When we start exploring data in CVE, there are often some variables that are single-valued, that is, all of the data has been reported as the same value. This could be because it is an unchanging set-point, always-closed (or open) valve position, a broken measurement, or misconfiguration somewhere upstream of the plant historian.
Usually we will briefly investigate these variables, spending long if they have significance (alarms configured on them, for instance), and them hide them, removing them from further consideration, as there is no useful information content in a single-valued variable. This can easily be done by hand when there are a handful of them, and it’s easy to do as they are very visually distinctive on the parallel plot.
These variables are easily seen in CVE, as seen in the following plot.
When there are only a handful, as here, it’s easy to spot them in passing, investigate, and then hide them (right-click on the variable label, and choose Hide). But when there are tens or more, as might happen when doing alarm work, sometimes you just want to hide them all. Or maybe export the variable IDs and then hide them. How can we do that quickly?
We’ll basically use the Alarm Count variable to find all variables that are single valued, then select them all. Once they’re selected we have lots of options: hide them in bulk, drop some edges on them and export the query to export the identifiers, etc.
Method
This assumes there are less than about 1000 variables, due to reasons mentioned down in the Notes section. If you have more, you can work on a portion (half or third) of the dataset at a time.
We’re going to use automatic scaling and the Alarm Count variable to identify all the variables that are single valued. The approach will be to scale the range on the variables to the full range of the data, then add ranges at about ±10% around the midpoint. If the data is single-valued, 100% of it will be in this range, otherwise some will be outside at the edge of the scale. The Alarm Count variable lets us find this, and pick out those variables.
- Add a new query. We’ll use this to put the ranges on to select the data near the (vertical) middle of the plot.
- Select the variables we’re interested in. This will usually be all the process variables, there’s normally no need to do the date/time variables or the lab qualities. I’ll usually do this by clicking the variable label just right of the dates, then scrolling all the way to the right of the parallel plot and shift-clicking the last targeted variable.
- Right-click on the parallel plot ABOVE the midpoint. The above is really important, as it will be the location the top of the ranges will be. Select “Range” from the dropdown. This adds range shapes to the added query on all the selected variables.
- The bottom of the range (upward facing triangles) is selected on all the variables. Drag this down to below the midpoint. CVE should now look something like this
5. Select the date-time variable, here Timestamp, and add a new Alarm Count variable.
6. A Pareto will pop up. We want the variables that are never “in alarm.” These will be at the far right (or you could use “Smallest First”). Find the leftmost that has zero, and double check by using “Locate Variable” that it is indeed single-valued. Then shift-click the variable label at the far right in the Pareto to select all these variables.

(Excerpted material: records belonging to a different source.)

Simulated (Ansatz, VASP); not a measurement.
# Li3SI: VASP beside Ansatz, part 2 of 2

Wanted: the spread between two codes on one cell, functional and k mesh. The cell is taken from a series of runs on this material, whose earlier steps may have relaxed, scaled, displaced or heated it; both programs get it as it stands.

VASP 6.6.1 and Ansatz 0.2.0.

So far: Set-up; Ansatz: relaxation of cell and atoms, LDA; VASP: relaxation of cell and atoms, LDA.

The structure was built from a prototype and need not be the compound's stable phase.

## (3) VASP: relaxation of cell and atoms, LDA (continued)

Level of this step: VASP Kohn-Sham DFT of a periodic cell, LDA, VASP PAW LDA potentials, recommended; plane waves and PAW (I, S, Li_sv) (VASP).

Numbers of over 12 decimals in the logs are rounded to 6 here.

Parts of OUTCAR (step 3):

7. You can then right-click and choose “Locate Variables” and all of these will be selected on the parallel plot. I’d usually move them all together at the right of the parallel plot to double check visibly before hiding them.
8. If you’d like to export the list of variables to make a list to investigate, you could export the Pareto plot values (CVE 2.8.2 or later), or add ranges to a new query, then export the query.
If you think a short video showing this would be useful, or have any other comments, please contact us at enquiries@ppcl.com and let us know.
Notes
Currently (2.8.0 & 2.8.2) CVE may crash if you create a query with ranges on more than 1000 variables. Normally this doesn’t come up with what we usually use queries for, but it may in this application. Just do half the variables (or a third…) at a time.